2019 Saw More Mass Killings In The U.S. Than Any Other Year

Perpetrators in the U.S. attacked people in 41 mass killings

For many people in the United States, 2019 will forever be marked by loss, given that the country saw more mass killings than in any year in the past.

According to a database compiled by the Associated Press, USA Today, and Northeastern University, perpetrators in the U.S. attacked people in 41 mass killings — defined as when four or more people were killed, according to USA Today. More than 210 people died in those attacks alone.

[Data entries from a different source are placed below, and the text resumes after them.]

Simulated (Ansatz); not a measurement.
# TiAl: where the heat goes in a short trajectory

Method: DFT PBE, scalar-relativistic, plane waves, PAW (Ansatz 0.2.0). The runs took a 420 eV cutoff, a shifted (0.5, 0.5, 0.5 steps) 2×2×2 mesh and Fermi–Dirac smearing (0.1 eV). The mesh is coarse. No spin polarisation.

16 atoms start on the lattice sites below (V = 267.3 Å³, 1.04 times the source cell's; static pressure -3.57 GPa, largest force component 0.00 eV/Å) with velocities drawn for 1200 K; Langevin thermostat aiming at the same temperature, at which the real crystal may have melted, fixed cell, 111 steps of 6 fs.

“What makes this even more exceptional is that mass killings are going up at a time when general homicides, overall homicides, are going down,” James Densley, a criminologist and professor at Metropolitan State University in Minnesota, told the AP. “As a percentage of homicides, these mass killings are also accounting for more deaths.”

This marks the most mass killings in the database, which goes back to the 1970s; the year with the second-most mass killings was 2006 with 38, the database showed. (The number of fatalities is eclipsed by 224 victims in 2017, due in part to the Las Vegas shooting that became the deadliest in modern American history, according to The Guardian.)

Among the mass killings this year, the first took place in January when a man killed four of his family members, according to USA Today. The violence continued into the year: In August, a gunman shot and killed 22 people and injured 24 others in El Paso, Texas; that same month, seven people were killed and more than 20 were wounded in Odessa, Texas; nine people were killed and 17 were wounded in Dayton, Ohio. Twelve people were killed and four wounded in Virginia Beach, Virginia, in May; in December, four people were killed in a kosher market in Jersey City, New Jersey.

Of the 41 incidents, the vast majority — 33, or 80 percent — were mass shootings, according to the database.

According to the nonprofit Gun Violence Archive, there have been 406 mass shootings — in which four or more people are shot but not necessarily killed — in the U.S. in 2019. That’s more mass shootings than there have been days, and more than any year since GVA started their database, CBS News reported.

These shootings have sparked a national debate about gun control, but most of the efforts — from instating federal background checks for buying weapons to reducing access to assault weapons – have stalled.

Nearly half of all U.S. states experienced mass killings, from New York to Alabama. While Democrats and Republicans disagree on what should be done to stop the slaying, one thing appears clear: something must be done.